Declining units, new risks
Sunset Park, the city’s second-most crowded neighborhood, has significant poverty even as certain blocks gentrify. In a neighborhood with no public housing, project based Section 8 has served as a crucial anchor for poor and working-class families.
In the program, federal subsidies pay the owner the difference between 30 percent of household income and market rent. In New York, it’s a less-known component of affordable housing, with some 45,000 units citywide; nationally, however, project-based Section 8 houses more people than either the better-known voucher-based Section 8 program or public housing.
Dozens of Sunset Park buildings—Ortiz estimates there were once some 2,000 units, though there’s no solid documentation—have left project-based Section 8 in the past ten to 15 years, as for-profit owners have pursued new opportunity in a changing market. (Project-based Section 8 buildings have both for-profit and nonprofit owners.)
As the city gentrified, the number of project-based Section 8 units declined, from 52,578 in 1990 to 45,120 at the end of 2012, observed the Community Service Society (CSS), in a 2013 policy paper aimed at the next mayor. “Section 8 can be really important in preserving part of a low-income community in the face of gentrification,” comments CSS housing policy analyst Tom Waters.
Project-based Section 8 housing “provides strong incentives for owners,” CSS (which is City Limits’ parent organization) said in the report. But that depends on funding keeping up with cost increases, and “[t]he budgeting dynamic in Congress today will make it harder to sustain these appropriations, ultimately placing the housing stock in jeopardy.”
Shift could hurt tenants
In Sunset Park, the existing incentives apparently have not been enough, given how many buildings have left the program. When buildings exit Section 8, residents on the lease should get an enhanced Section 8 voucher—a so-called “sticky voucher”—to subsidize their rent so they pay the same. However, as New York State Tenants & Neighbors explains, tenants may no longer qualify for vouchers, if the unit doesn’t pass a new inspection, if any household member has committed a felony in the past five years, or if the apartment size is no longer appropriate for the household.?
Ortiz notes that the voucher program will offer less protection to those living doubled up or with incomes that fluctuate. Some residents have taken in relatives or friends, but if those newer residents aren’t on the lease, they won’t get a voucher, and the household size of the leaseholder may not match up with the apartment.
In some cases, when new leases are issued, families will have to move to smaller apartments within the overall contract—which includes numerous buildings—rather than their own building. “Who’s going to pay their moving expenses?” Ortiz asks. (While residents whose household size changes might have to move during a lease renewal under project-based Section 8, the program in practice is often less stringent.)

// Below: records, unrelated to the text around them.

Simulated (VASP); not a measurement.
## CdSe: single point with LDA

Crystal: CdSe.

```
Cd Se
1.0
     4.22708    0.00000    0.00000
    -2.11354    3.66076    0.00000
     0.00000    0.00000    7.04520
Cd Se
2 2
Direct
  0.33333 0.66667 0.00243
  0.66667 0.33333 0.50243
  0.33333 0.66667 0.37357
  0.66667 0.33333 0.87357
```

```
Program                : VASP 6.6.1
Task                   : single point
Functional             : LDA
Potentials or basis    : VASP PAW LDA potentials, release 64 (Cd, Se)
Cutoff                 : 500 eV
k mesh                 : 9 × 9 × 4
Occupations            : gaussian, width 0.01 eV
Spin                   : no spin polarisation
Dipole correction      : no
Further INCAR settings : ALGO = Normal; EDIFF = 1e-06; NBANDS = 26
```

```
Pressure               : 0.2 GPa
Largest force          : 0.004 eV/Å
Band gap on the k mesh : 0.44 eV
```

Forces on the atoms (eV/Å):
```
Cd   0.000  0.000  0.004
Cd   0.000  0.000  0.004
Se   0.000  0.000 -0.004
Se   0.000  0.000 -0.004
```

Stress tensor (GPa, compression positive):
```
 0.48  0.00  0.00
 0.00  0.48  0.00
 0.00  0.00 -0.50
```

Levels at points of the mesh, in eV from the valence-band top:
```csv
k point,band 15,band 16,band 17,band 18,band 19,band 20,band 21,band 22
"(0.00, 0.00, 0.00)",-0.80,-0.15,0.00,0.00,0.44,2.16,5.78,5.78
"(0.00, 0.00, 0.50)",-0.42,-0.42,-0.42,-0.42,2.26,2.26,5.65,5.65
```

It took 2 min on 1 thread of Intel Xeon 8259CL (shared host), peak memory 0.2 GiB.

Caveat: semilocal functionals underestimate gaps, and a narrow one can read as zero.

Also, project-based Section 8 is more forgiving than voucher-based Section 8 for those whose income fluctuates. If those in the project-based program see their income rise, they’d just pay “ceiling rent.” But under the voucher system, they’d lose their sticky voucher once they reported new, higher income—and then, if they lost that job and experienced a lower income, would go to the end of the line for vouchers, Ortiz points out.
And if residents with sticky vouchers leaves the building, they only qualify for a regular Section 8 voucher, which has a lower income eligibility: 50 percent of Area Median Income vs. 95 percent of AMI for the enhanced voucher that residents remaining in the building would receive.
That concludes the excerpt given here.